What is it? How is it manifested by the events that led to the creation of this holiday?


"18,500 people went to the party and ate and drank and degenerated. Stood the Satan and said: 'God, how long will You stand by this nation who remove their hearts and loyalty from you?!' And God said to Satan: 'Bring me a scroll and I will write and sign destruction upon it.'" (Esther Rabba 7:13)


At the time in which the Purim story takes place, the Jewish people were in exile in Persia. As the story begins, a large portion of the Jewish people participated in and enjoyed a decadent party hosted by King Achashverosh, at which use was made of the holy vessels from the Jews' destroyed Temple in Jerusalem. This act of reveling in the pleasure of eating and drinking with the victorious ruler who had brought about their national downfall represented such disloyalty and severance of their connection with God, that God Himself "signed off" the Jewish people. It is as if the divorce papers arrived in the mail and God had only to sign them and send them back.

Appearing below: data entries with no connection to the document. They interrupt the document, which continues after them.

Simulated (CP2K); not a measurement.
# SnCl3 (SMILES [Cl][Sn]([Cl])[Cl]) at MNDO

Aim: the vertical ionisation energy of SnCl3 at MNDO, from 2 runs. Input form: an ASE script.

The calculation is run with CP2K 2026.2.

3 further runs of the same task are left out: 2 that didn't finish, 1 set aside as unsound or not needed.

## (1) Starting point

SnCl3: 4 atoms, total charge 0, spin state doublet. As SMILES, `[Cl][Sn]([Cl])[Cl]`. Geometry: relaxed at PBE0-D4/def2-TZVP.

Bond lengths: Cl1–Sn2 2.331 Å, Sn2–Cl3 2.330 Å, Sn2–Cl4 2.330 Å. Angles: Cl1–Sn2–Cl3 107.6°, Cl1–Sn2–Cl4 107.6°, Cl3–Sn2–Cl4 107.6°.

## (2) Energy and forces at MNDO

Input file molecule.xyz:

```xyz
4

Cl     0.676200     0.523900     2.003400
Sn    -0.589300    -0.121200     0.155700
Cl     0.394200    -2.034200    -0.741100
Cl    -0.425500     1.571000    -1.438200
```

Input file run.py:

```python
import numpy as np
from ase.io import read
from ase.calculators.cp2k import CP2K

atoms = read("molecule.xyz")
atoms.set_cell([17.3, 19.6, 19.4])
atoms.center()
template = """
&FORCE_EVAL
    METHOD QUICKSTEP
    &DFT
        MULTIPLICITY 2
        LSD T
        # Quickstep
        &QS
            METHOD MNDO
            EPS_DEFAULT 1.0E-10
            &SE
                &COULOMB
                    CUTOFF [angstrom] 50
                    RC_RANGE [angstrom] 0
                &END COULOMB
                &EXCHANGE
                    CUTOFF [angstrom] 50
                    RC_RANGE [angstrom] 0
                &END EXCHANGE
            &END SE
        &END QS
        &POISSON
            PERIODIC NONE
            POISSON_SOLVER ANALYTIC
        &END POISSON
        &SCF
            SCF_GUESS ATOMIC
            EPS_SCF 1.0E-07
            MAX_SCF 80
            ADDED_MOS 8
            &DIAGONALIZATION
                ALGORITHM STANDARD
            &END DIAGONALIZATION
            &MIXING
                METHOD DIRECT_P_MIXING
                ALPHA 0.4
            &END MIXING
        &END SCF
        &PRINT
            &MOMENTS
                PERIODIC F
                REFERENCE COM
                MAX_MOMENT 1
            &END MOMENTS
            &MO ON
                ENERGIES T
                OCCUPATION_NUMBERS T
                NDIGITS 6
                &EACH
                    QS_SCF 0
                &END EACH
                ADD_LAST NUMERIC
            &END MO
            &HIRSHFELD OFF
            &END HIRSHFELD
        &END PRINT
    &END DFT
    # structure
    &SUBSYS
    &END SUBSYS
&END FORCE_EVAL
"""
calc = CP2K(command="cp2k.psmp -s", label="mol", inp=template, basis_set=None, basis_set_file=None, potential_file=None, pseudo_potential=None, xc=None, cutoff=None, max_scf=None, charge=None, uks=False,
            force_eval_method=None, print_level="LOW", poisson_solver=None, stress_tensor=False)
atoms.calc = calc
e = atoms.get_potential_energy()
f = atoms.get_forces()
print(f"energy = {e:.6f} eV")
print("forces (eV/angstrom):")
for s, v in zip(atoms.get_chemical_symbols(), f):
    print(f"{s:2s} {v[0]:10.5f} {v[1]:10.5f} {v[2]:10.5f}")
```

The immense gravity of the danger was generated by the fact that God himself decided He was no longer a backer in this deal.

The danger in which the Jewish nation found themselves as events developed (Haman's suggestion and Achashverosh's consent and decree to kill all Jewish men, women and children on the 13th of Adar) was a direct result of that Godly sign-off. Differently from every other period in Jewish history in which "they (the nations) rise against us to destroy us" (Hagaddah) but "God who sits in heaven and laughs" (Psalms) prevents their evil intentions from coming to fruition, here the immense gravity of the danger was generated by the fact that God himself decided He was no longer a backer in this deal. The partnership was off.

As soon as this happens, the regular status quo falls apart. No longer can there be a "natural" set of rules of cause and effect, whereby when the Jewish people sin and distance themselves from God, they are faced with challenge and difficulty; they then repent and God redeems them, restoring the relationship. Now, however, the danger is looming. We are catapulted into a situation of such disastrous proportions that our actual survival as a nation is at stake.

Never before was the possibility of our destruction so real and so imminent. And from these dire circumstances arose a correspondingly incomprehensible and miraculous salvation. A complete "turnabout" in every sense of the word, in which God's mercy, compassion and love overturned the evil forces of despair, hopelessness and destruction. As a parent acts when his child is in real danger, money becomes no object and all considerations pale in comparison to the importance of keeping her alive.


In the Purim story, Mordechai, upon hearing about Haman's decree of destruction (and according to the Midrash, upon understanding from Elijah the prophet that this was an unshakeable decree written and signed by God Himself), asks Esther to go immediately to the king and ask for mercy for her nation. Esther wants to wait for the right moment when Achashverosh will call her, and then figure out a plan to work things out. Mordechai tells her that if she misses this opportunity, "salvation will come to the Jews from another place and you and your family will be lost" (The Book of Esther,4:14).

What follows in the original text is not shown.